Saturday, November 10, 2007

Words, by this point, have long since failed me to describe what a nightmare this season of Notre Dame football. I have friends and relatives who have as solid a track record of supporting this team as I do who have given up watching the games. It's just that depressing. But I'm still watching. Even though the Ohio State game against Illinois was much better than this contest against Air Force, I still watched the entire sad spectacle.

I said all that to say this. I find myself in the unenviable position of defending the indefensible Charlie Weis from the various people in the media who insist on attacking him or criticizing him. This piece by Kevin Blackistone is well thought out, but it operates on a faulty premise. This season has made history in all the wrong ways and for all the wrong reasons. But that doesn't gild the memory of the Tyrone Willingham era.

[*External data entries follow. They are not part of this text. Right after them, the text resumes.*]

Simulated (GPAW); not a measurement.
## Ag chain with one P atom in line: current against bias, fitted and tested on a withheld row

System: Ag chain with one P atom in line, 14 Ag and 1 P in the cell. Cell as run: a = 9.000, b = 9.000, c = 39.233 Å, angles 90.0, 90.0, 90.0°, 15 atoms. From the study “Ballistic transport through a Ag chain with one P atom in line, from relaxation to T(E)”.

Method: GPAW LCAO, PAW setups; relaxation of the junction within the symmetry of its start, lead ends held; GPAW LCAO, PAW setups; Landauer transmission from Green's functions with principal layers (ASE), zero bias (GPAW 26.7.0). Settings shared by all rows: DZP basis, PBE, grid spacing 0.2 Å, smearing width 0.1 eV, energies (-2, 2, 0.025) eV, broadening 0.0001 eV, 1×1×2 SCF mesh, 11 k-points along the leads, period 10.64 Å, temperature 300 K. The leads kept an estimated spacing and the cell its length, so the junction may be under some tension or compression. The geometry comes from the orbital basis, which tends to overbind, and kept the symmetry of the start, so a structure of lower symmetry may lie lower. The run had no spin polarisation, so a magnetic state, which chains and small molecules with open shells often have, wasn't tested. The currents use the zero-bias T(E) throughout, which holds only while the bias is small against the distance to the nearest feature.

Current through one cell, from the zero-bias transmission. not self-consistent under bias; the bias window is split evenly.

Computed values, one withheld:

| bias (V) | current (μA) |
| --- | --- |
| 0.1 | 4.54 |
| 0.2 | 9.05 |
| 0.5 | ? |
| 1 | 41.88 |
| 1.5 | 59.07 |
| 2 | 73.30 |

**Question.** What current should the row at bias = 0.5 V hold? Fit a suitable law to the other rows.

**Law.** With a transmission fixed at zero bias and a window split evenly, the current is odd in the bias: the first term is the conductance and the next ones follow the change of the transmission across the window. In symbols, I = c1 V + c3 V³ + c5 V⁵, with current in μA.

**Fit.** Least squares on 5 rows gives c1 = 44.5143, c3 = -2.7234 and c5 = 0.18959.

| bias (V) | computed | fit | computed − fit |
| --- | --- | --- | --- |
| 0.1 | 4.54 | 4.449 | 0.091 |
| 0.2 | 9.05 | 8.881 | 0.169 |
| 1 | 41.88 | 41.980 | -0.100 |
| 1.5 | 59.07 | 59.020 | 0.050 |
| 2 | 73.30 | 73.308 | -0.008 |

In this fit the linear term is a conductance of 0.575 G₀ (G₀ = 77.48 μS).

I am sorry for the man in that firing situation. Tyrone Willingham struck me as an intelligent, decent man of integrity. He seemed like a thoroughly nice man, but we all know where the nice guy finishes. He did have a winning record (barely) at the University of Notre Dame. In his final season, Notre Dame did finish above .500 and limped into eligibility for one of the more minor of the minor bowls. In his best season, the team fell apart down the stretch after a start in which the breaks beat his opponents and then suffered abject humiliation at the hands of NC State in the Gator Bowl (one of the most major of the minor bowls).

Charlie Weis is a stubborn, somewhat difficult man with the media. And for that I admire him. Why appear chastened and contrite before the self appointed kingmakers? Would that make a 1-9 season hurt any less? Would losing to Air Force, Navy and BC be less humiliating? No, so you might as well go down with pride and arrogance.

One can talk about Weis taking a team to two BCS bowls with a core group of players recruited by Ty Willingham. But one should analyze that statement to the fullest. Did Willingham take those guys to a BCS bowl? The answer - not only a rousing no, but it should be coupled with the reminder that Ty himself enjoyed his most successful season with players recruited by Bob Davie.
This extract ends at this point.